The first time that I did a Docker installation of a BigchainDB blockchain, there was a graceful implementation on Mac & a kludge requiring 3 more pieces of software for Windows and it was problematic. (Docker & its smarter cousin Kubernetes are small, custom-configured server deployment execution environments that run on a laptop & act as a blockchain servers).
Because Mac is Unix based, and if you know Linux, you can actually fix installations that don't work. When a Microsoft Installer does something, everything is opaque & unfixable unless you have a few months to trace things through.
Now don't get me wrong. Mac blockchain installs are weird. You need a pile of stuff like curl, git, brew, node, npm, nvm, lts, as well as a couple of C & C++ compilers. You feel like you are typing in a Bosnian dialect and you would like to buy a vowel. However, since you are issuing these commands separately, you knows what fails and what needs fixing. It isn't easier, but it is quicker to production.
Blockchains need crypto, hashing, peer networking and a database to make them blockchains. They ain't simple databases.
(originally appeared as a LinkedIn post: https://www.linkedin.com/in/ken-bodnar-57b635133/ )
Transcendence in Blockchain
Blockchain 1.0 is toast. Creating ERC20 tokens today for payments is just another form of butt-scratching. It seems that almost every new offering today is just digital effluvia from a duplicated singleton button that everyone seems to want to press to make magic. Newsflash - only 8% of ICOs ever hit the exchanges. Why? Because there is no transcendence.
New technology implies a transcendence of the stuff used to comprise it. Bitcoin transcended blockchain and became a crypto currency. Ethereum transcended Bitcoin by introducing smart contracts. Both Bitcoin and Ethereum have value as a crypto-currency arising from their unique transcendence of their constituent elements. If you are making crypto because you have a different way to spend it, you are just like the guy who says that he has invented a new word called 'plagiarism'.

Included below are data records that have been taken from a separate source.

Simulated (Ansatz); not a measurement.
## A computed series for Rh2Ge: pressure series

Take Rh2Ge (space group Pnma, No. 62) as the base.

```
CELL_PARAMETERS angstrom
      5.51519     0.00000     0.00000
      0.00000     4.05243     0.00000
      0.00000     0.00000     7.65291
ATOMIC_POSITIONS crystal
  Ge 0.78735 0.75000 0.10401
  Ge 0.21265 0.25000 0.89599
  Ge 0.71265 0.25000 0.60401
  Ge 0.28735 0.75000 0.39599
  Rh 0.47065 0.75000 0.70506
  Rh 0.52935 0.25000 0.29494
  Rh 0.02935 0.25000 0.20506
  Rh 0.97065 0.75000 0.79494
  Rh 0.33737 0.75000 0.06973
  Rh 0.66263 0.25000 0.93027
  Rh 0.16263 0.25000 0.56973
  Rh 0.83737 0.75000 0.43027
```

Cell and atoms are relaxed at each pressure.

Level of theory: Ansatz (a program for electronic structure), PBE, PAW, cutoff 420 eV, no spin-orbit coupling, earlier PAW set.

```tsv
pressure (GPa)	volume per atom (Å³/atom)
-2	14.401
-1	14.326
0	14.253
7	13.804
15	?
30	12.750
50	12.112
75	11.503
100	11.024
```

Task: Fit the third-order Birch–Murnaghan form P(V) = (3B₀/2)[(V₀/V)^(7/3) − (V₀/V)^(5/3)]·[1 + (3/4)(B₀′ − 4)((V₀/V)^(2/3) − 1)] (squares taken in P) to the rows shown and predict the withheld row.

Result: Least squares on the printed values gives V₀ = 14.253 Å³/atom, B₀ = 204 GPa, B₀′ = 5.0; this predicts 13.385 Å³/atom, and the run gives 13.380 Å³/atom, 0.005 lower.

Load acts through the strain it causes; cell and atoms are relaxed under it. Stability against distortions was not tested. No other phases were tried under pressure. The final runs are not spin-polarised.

Blockchain is secure, transparent, autonomous & outage resistant. You have to find a way to use those constituent elements in an enchanting way that goes beyond the mere attributes of blockchain, Bitcoin or Ethereum. It has to transcend all of that.
When you use blockchain & tokens in a new way that changes forever the old way, you are truly disruptive.
If I had a dollar for all ICOs that were truly disruptive, I'd be broke.
(originally appeared as a LinkedIn post: https://www.linkedin.com/in/ken-bodnar-57b635133/ )
The Future of Things: Tokenization and Blockchain
I was an early adopter of the internet. It was put on my desk when I worked in a communications research lab. At the time, there were usegroups (electronic bulletin boards) and scientific papers. It was neat but it didn't seem like much. There was no Google. There was no search. The way to discover sites was with a spider written by a guy name Bob who had a Cool Sites that he spidered (web crawled). A little while later, the very coolest and neatest thing on the internet, was a picture of a coffe pot in an English University that refreshed every 15 minutes. I thought that it was neat, but at that point in time, I could not even envision how dramatically the Internet would change life.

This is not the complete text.